Electronic – Could the software cause permanent damage to microSD

microcontrollersd

We are using microSDs as a main memory in our devices (raw mode, SPI interface, STM32 MCU), and in these years we had many problems with them.

We have upgraded our drivers many times, and we added many hardware protections to boards too. until now we have solved many problems but there are some remaining problems too. We know that our microSDs have a poor quality and sometimes they find permanent damage (bad sectors, write protected , …).

My question is that theoretically is it possible to do permanent damage to microSD by software (low level driver)?

Best Answer

Yes, it is possible to render an SD card completely inoperable simply by using it "normally". Low level software always gets in the way whether you want it to or not.

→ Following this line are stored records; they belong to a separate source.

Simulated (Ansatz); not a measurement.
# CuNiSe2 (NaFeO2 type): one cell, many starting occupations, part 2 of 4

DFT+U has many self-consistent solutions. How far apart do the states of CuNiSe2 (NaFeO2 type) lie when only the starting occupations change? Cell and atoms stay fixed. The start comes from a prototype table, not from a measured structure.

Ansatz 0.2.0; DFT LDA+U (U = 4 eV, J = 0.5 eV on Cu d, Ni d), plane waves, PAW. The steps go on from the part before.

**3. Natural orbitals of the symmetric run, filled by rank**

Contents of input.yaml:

The SDCard itself contains firmware that makes the final decision whether or not to write data to a given location. Your OS level drivers are unlikely to have much influence on the health of the disk. The total amount of data written will ultimately govern the rate of wear to the card.

Do not buy cheap consumer grade SDCards, you should consider buying the more expensive industrial grade cards and go with ones rated for a wider operating temperature range.

My company did a destructive test of the high end industrial cards and it took a full 3 weeks of constant overwriting to see the first write error, that was after about 18 terabytes had been written.

The cheaper cards gave up completely after only a couple of days - that is to say that it became impossible to write anything at all to the card. The OS itself refused to understand the geometry meaning that it was not possible to recover the card back to normal usage - the card was worn out to the point of uselessness.

We concluded that SDcards are a pretty crummy storage medium but for low-rate usage, although they will probably be fine as long as you are willing to over-spec them to provide maybe four times more storage than your project really needs.